After a disastrous second quarter last night, the Raptors turned things around in the third, and it looked like we might be headed for a third straight late-game thriller, following the two-point win against Portland and the OT loss in Detroit.
Alas, the Raptors fell apart in the fourth and came out on the losing end, making it two straight losses and dropping them to a (still very good!) 46-19. Let’s get to the thoughts:
The Leonard-Lowry PnRs are Creeping In
Something we’re seeing a little bit more of — just a little bit! — lately are some Kyle Lowry-Kawhi Leonard pick and rolls. We got one early one last night, that freed Leonard for a drive, and we got one on Leonard’s game-winning shot against Portland the other day.
This is something I’ve been wanting to see more of, but I also understand why Nick Nurse might not want to show it too much — you don’t want to give away too much of what might be your best late-game offense. Similarly, the Golden State Warriors can unleash an even more devastating combo — the Kevin Durant-Stephen Curry pick-and-roll — but Steve Kerr saves it for high-leverage situations.

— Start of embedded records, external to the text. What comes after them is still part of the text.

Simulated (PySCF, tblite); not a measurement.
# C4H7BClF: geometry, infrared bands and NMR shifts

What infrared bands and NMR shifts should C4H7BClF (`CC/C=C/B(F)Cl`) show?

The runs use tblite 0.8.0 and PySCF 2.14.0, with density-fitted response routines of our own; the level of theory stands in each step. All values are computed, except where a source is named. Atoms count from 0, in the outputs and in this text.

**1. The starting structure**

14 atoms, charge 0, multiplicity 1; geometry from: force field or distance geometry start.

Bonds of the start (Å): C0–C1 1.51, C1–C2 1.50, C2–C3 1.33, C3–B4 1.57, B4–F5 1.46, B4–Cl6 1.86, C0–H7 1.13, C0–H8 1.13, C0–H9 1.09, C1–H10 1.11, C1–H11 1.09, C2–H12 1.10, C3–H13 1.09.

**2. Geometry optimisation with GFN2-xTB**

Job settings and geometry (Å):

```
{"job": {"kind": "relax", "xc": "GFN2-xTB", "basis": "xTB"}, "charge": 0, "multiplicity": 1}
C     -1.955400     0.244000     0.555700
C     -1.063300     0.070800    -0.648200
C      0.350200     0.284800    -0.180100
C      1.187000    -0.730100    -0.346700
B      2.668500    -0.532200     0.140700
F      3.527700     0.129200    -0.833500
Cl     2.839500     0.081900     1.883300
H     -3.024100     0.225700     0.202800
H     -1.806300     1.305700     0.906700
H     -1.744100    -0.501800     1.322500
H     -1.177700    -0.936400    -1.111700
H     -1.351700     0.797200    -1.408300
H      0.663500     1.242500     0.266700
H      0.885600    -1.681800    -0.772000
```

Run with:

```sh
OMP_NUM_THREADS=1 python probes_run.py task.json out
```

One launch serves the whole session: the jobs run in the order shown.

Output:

If you can get a smaller point guard to switch onto Leonard (like Lillard in that Portland game) or a slower big to switch onto Lowry, obviously, that’s hugely beneficial to the Raps. So let’s see how much more of it we see down the stretch, and into the postseason.
Gotta Chase the Long Balls
Jack Armstrong mentioned it, and it’s true — when you’re playing against team that launches a lot of three-pointers, you have to be willing to expend the extra energy on the defensive glass. Threes mean long rebounds, and hauling those in requires extra awareness and extra effort. All to often last night, especially in the first half, the Raptors didn’t bring it.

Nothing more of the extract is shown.